"Satire ends at the very point where hatred of the world's abuses becomes irrelevant. This point is reached when absurdity gains control of that plane of experience at which men, throughout the ages, have formed their idea of order and normality [...] When Hitler came to power, Karl Kraus realized that it was the end of his satirical world. In 1919 he said of The Last Days of Mankind that its satirical inventions and exaggerations were mere quotations of what was said and done. Hitler's Germany reversed the situation: her words and deeds merely quoted, and by quoting exaggerated beyond belief, the satirist's inventions."
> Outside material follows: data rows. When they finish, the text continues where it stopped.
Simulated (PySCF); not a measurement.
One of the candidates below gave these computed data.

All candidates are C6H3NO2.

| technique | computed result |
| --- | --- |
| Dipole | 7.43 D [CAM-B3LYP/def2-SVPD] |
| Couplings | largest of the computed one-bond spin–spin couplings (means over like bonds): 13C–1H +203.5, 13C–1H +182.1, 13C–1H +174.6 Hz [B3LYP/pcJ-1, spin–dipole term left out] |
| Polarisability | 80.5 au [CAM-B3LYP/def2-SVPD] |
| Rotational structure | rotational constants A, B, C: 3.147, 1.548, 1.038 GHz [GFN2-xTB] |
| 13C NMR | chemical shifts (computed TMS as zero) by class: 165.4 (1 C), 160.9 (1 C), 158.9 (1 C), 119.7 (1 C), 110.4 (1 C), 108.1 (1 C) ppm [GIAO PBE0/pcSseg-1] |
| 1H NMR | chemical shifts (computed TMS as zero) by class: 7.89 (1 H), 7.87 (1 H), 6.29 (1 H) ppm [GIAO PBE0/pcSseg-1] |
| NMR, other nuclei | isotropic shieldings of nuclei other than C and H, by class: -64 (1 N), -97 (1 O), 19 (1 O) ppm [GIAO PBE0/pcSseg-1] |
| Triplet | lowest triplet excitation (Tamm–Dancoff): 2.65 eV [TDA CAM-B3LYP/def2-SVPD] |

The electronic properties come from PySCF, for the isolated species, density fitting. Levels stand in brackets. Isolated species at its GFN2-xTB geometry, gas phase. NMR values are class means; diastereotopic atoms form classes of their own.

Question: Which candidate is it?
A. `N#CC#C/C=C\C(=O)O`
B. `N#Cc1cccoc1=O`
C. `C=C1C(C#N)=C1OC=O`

Eric Heller, from The Dear Purchase (Bowes & Bowes, 1971), p. 259
Below are three examples from contemporary culture that show a similar tendency to that described by Heller: what would have previously been satirical commentary on a particular event or cultural tendency (the mourning of the death of a billionaire technocrat, the insularity of academic political correctness, or the commodification of anti-capitalist discourse) is produced now as sincere expression by the would-be cultural target. Like Kraus during WWII, today's satirists are out of a job.
1. "Steve Nagata, right, holds an Apple iPad displaying an image of a candle as he takes part in a vigil outside the company's store in the Ginza district of Tokyo on Oct. 6, 2011."
3. Tote bag worn by a graduate student at my university.
I wanted to go one better. I wanted to petition to get Adorno a star on Hollywood Boulevard; an impossible proposition that would probably gain me two sets of enemies simultaneously, but sure would be fun. I suppose this is as much double satire, with no where to land.